The inconvenient fact about nonbinary identity is that, like any other gender identity, it is ultimately a social construction. Valid or not, what we think we “are” on some essential, intrinsic level is just as amorphous and contingent as other gender experiences.
What I mean by this is that it’s not actually a bad thing to be self-reflective (or self-reflexive) when it comes to gender. Nothing “happens” once you “discover” some truth about who you are, if such a discovery is even possible. We’re no more or less valid than anyone else.
I think as nonbinary people we’re used to being constantly questioned and interrogated on our experiences, so it’s perfectly understandable that anything that feels like a challenge would be met with pushback. Still, there’s some utility in being critical about our identities.
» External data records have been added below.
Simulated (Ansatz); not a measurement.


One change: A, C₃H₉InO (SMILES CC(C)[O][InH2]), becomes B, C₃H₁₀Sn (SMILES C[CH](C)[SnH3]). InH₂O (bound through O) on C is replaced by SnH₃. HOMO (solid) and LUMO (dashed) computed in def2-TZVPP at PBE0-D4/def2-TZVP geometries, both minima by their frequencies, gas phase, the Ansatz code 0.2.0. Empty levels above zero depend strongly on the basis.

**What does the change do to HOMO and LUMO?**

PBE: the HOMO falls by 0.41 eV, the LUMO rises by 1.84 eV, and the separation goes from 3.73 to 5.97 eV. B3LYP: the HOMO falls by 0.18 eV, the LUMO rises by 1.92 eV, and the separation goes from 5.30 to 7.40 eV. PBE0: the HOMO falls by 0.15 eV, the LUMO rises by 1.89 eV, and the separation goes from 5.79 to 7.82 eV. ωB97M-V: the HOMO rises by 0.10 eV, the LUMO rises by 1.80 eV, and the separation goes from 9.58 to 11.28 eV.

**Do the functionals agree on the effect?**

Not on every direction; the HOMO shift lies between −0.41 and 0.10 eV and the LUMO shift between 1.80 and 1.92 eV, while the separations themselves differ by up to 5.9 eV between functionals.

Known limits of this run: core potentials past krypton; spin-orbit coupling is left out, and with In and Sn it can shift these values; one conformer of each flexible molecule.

It is a sort of basic truism of cissexism that there “is” some intrinsic, real, legitimate gender at the core of every person’s experience; what feminism does (and what transexuality does) is disrupt that notion of metaphysical essentialism.
My point is that you cannot (responsibly) reject the notion of fixed, essential binary gender identity on the one hand, and affirm the notion of a stable, intrinsic nonbinary gender identity on the other. Both identity projects work to naturalize a socially imposed class system.
The goal is not to make more genders — an identity for every difference. The goal is to end gender-based oppression.